Bankruptcy Judge Kevin Gross remarked in his recent ruling that ongoing SCO Group litigation attempts were like a bad version of Samuel Beckett's play, Waiting for Godot. The almost decade-long legal saga gained publicity in the FOSS community for targeting Linux as illegally containing licensed AT&T UNIX System V source code.
According to Ars Technica, as part of its Chapter 11 restructuring, SCO has indicated in a required SEC filing that CEO Darl McBride is Estragon, gone, gone, gone! McBride was behind the attempts to sue multiple corporate Linux users and demand hefty licensing fees. However, during the protracted litigation the strategy backfired when an internal SCO memo surfaced that revealed audits of Linux, by SCO itself, found no evidence of any UNIX license infringements. The courts also determined that SCO never actually owned the relevant UNIX copyrights in the first place.
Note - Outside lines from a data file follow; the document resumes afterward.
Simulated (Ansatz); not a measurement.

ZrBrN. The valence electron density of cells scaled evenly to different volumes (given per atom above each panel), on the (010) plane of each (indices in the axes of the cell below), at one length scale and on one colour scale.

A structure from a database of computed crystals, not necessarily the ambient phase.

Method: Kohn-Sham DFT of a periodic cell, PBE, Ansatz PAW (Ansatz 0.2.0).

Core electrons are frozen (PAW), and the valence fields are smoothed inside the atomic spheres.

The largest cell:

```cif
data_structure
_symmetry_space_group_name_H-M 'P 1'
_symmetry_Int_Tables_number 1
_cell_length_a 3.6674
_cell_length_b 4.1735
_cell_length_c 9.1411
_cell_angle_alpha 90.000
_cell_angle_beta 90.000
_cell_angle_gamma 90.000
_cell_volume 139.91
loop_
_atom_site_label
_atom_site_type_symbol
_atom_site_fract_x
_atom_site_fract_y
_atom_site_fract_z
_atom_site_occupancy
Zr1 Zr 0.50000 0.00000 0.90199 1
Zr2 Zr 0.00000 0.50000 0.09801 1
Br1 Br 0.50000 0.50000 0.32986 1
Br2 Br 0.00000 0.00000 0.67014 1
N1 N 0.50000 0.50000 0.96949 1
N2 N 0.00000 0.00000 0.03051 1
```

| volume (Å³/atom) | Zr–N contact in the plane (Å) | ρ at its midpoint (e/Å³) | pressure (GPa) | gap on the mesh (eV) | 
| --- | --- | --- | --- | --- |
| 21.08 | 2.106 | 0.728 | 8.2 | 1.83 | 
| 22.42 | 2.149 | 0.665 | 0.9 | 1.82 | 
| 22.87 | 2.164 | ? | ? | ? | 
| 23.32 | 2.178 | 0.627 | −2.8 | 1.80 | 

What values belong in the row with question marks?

During 2003-2004, all these legal machinations led me to investigate SCO's claims more deeply, while writing Chap. 4 "Linux Load Average" for my Perl::PDQ book. I didn't want to get indirectly caught up in the litigation for making statements that weren't true. A central question hinged off a public email put out by Linus Torvalds, where he stated categorically that he wrote every bit (literally) of the original Linux kernel. Even if that were true, how could he be absolutely certain that someone else, as part of an open source contribution, did not introduce System V code into later Linux versions? In particular, the load average code in the kernel is the sort of thing that one would not necessarily want to reinvent. Consistent with OO reuse philosophy, why not just insert existing code? SCO actually claimed that IBM was guilty of doing just that. Regardless of what IBM did or did not do with Linux code, from a purely engineering standpoint, reuse makes a lot of sense.
In the upcoming GCaP class (Nov 16-20), there is a module entitled "Linux, Lexus, Linus and Load", where I show how I resolved this question in favor of Torvalds by comparing the code for the load average in Linux 2.6 online (thanks LXR in Norway!), FreeBSD and Solaris. Along the way, I also discovered that not only is load-average instrumentation multifarious in its manifestations, but the concept has its origin in the CTSS project at MIT, which predates UNIX by about a decade!